Mexico’s Next Government Faces Bind In Pemex Ethane Deal

Instant Max AI

(Reuters, Diego Oré, 17.Oct.2018) — Mexico’s incoming government will soon inherit a costly dilemma over an ethane supply contract between national oil company Pemex and a consortium led by a unit of Brazilian builder Odebrecht.

Under the contract’s terms, Pemex has had to supply ethane well below current market prices.

A hydrocarbon that comes from natural gas, ethane is used to make ethylene, which in turn is used to make the common plastic polyethylene at the Braskem-Idesa plant near the Gulf coast port of Coatzacoalcos.

The plant is operated by the consortium in which Odebrecht’s unit Braskem has a 70 percent stake and Mexico’s Grupo Idesa holds the remainder.

Energy aides to President-elect Andres Manuel Lopez, who takes office Dec. 1, have said the contract is problematic, but have not yet said what the new government will do about it.

“The contract with Braskem is very damaging to Mexico’s interests,” Sen. Armando Guadiana, of Lopez Obrador’s Morena party and heads the Senate energy commission, told Reuters last week. Pemex is fully owned by the government.

The Braskem-Idesa consortium told Reuters last week it has no plans to void the contract.

If President-elect Lopez Obrador were to direct Pemex to cancel the contract, it would be forced to purchase from the consortium the sprawling Etileno XXI petrochemical facility currently valued at $1.26 billion (£956.43 million), according to a contract annex seen by Reuters.

Neither Pemex or Braskem responded to questions about the valuation.

Conversely, if the new government opted to stick to the deal, it could only hope for more favourable ethane prices that might reduce its losses.

MUTUALLY BENEFICIAL?

Under the terms of the 20-year-long contract, Pemex committed to selling ethane to Braskem-Idesa for 16 cents per gallon. When the contract was signed in 2010 market prices for ethane were three times that, at 50 cents per gallon.

Current ethane prices hover around 40 cents per gallon.

A Pemex spokesman said the contract, which took effect in 2016, “responded to the market conditions of that time.”

Before the facility began operations in 2016, Pemex produced more ethane than it needed, forcing it to inject excess supply back into its natural gas pipelines.

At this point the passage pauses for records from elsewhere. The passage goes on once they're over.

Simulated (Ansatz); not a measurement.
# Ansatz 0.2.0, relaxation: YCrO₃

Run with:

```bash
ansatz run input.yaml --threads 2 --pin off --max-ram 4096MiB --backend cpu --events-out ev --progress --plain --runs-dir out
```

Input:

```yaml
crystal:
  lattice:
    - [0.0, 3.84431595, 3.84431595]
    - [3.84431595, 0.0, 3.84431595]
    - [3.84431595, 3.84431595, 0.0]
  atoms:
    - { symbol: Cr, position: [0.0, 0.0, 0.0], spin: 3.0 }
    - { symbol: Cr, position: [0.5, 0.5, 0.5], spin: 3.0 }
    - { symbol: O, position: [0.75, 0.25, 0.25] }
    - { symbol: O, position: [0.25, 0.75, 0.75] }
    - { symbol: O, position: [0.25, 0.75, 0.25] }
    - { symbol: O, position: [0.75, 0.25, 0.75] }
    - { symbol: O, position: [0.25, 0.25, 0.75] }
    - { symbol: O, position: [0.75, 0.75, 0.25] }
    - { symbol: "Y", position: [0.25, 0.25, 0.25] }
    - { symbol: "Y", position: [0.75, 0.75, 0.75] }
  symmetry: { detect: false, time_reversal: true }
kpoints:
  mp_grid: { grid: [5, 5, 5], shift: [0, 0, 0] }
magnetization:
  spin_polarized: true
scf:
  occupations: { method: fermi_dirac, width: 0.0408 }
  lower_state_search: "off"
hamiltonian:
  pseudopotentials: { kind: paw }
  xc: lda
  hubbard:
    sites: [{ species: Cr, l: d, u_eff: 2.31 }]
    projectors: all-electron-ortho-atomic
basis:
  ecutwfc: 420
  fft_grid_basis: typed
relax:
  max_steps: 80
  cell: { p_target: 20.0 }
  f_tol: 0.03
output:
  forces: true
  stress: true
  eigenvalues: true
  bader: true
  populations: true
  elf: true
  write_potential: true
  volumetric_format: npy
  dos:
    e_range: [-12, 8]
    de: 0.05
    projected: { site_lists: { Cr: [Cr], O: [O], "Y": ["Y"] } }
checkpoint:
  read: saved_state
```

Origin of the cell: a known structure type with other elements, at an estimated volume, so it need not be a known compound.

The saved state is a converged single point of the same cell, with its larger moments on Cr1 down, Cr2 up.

Pemex’s production of ethane this year averages 88,000 bpd, but this is now insufficient to supply its own Morelos and Cangrejera petrochemical facilities that require a combined 66,900 bpd, plus the Baskem-Idesa contract obligation of 66,000 bpd.

As a result Pemex was forced to turn to ethane imports this year for the first time as domestic oil and gas production continues to fall, costing Pemex some $50 million during the first half of 2018, according to Reuters calculations, due to the cost of imported ethane at market rates compared to the cheaper fixed price in the contract with the Braskem-Idesa consortium.

If Pemex is left without enough ethane, it would have to shut down the so-called cracking plants at its two petrochemical facilities, and the cost of re-starting them after being idled one week would be some $2.6 million, according to comments from the head of Pemex’s ethylene unit, Alejandro Cruz, at a board meeting in December.

In June, pricing agency Platts reported that Pemex entered into a $237.6 million contract with Swiss commodities trader Vitol to supply 720,000 tonnes of ethane to Pemex through 2020.

Both Pemex and Vitol declined to confirm the deal.

In 2016, Mexico’s federal auditor determined that Pemex ethane exports during a 10-month stretch of that year could have yielded the company more than $100 million had it not been for the Braskem-Idesa contract.

Using official data, Reuters calculated a similar $100 million opportunity cost in 2017.

Both Pemex and Braskem declined to comment on the calculations.

Braskem said the contract was mutually beneficial, arguing that it helps cut Mexico’s reliance on foreign plastics.

“We are not planning on undoing a positive contractual relationship that we’ve been building with Pemex and that brings benefits to all,” said Sergio Plata, head of institutional relations for the Braskem-Idesa consortium.

Rocio Nahle, Lopez Obrador’s pick to be Mexico’s new energy minister, has said the incoming government will review the Braskem-Idesa contract for possible signs of corruption, part of a broader energy contract review.

The consortium’s Plata said he was confident the contract will not be modified.

According to a transcript of a recent session of the board of directors of Pemex’s ethane unit, acting director Rodulfo Figueroa, admitted that supplying the gas is “the most serious problem” it faces.

Lopez Obrador’s incoming transportation minister, Javier Jimenez Espriu, is an alternate member of the Grupo Idesa board of directors but told Reuters the contract was reviewed by the separate board of the Braskem-Idesa joint venture.

Luis Miguel Labardini, a Mexico City-based energy consultant, said an even bigger problem for Pemex lies with whoever agreed to the contract’s terms in the first place.

“We should give the benefit of the doubt to whoever negotiated this contract that they didn’t act in bad faith,” he said. “But they were negligent.”